I have, however, two points on the provisions relating to Scotland. I am delighted to see the noble Baroness, Lady Goldie, here, because she will recall our discussions relating to what is now Section 8 of the Act, when I argued that consent of the Scottish Parliament should be required in the exercise of powers relating to Scotland in any way. As I recall it, she gave me an assurance that the Scottish Government would be consulted on any such amendments and, in the end, I was content with that. It is not in the legislation itself but, rather like the Sewel convention, it is part of the background to the exercise of the power to make regulations under the Act.
My first question is short and technical and relates to the provision in Part 1 of the schedule to which the Minister referred—the reference to the Scotland Act 1998 and the repeal of paragraph 28 of Schedule 8. The reason I refer to it is that it is laid down in Section 8(7) of the European Union (Withdrawal) Act 2018 that regulations under Section 8 may not do various things, among which is to,
“amend or repeal the Scotland Act”.
What is happening here is an amendment to the Scotland Act. That provision is qualified by stating that it does not apply if,
“the regulations are made by virtue of paragraph 21(b) of Schedule 7 to this Act”.
I notice that in the preamble to the regulations, reference is made to that paragraph.
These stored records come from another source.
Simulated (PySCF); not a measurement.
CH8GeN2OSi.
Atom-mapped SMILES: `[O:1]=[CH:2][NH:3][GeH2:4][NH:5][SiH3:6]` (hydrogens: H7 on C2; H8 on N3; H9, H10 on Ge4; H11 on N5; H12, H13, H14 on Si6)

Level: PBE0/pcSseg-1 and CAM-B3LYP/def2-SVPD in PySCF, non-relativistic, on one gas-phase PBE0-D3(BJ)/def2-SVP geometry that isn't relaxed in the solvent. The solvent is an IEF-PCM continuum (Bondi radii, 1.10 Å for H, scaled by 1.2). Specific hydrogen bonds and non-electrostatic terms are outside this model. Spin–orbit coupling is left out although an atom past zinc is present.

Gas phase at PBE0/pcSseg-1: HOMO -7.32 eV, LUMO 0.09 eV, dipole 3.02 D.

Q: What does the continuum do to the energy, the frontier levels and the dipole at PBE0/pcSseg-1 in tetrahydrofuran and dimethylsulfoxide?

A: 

My point is very short. I seek confirmation from the Minister that what we see in Part 1 of the schedule is an exercise of the power under paragraph 21(b) of the schedule and not under Section 8, because if it is under Section 8 standing alone, it would seem to be contrary to the prohibition in subsection (7). I think that is a relatively straightforward point, and I do not imagine that it will cause the Minister any concern.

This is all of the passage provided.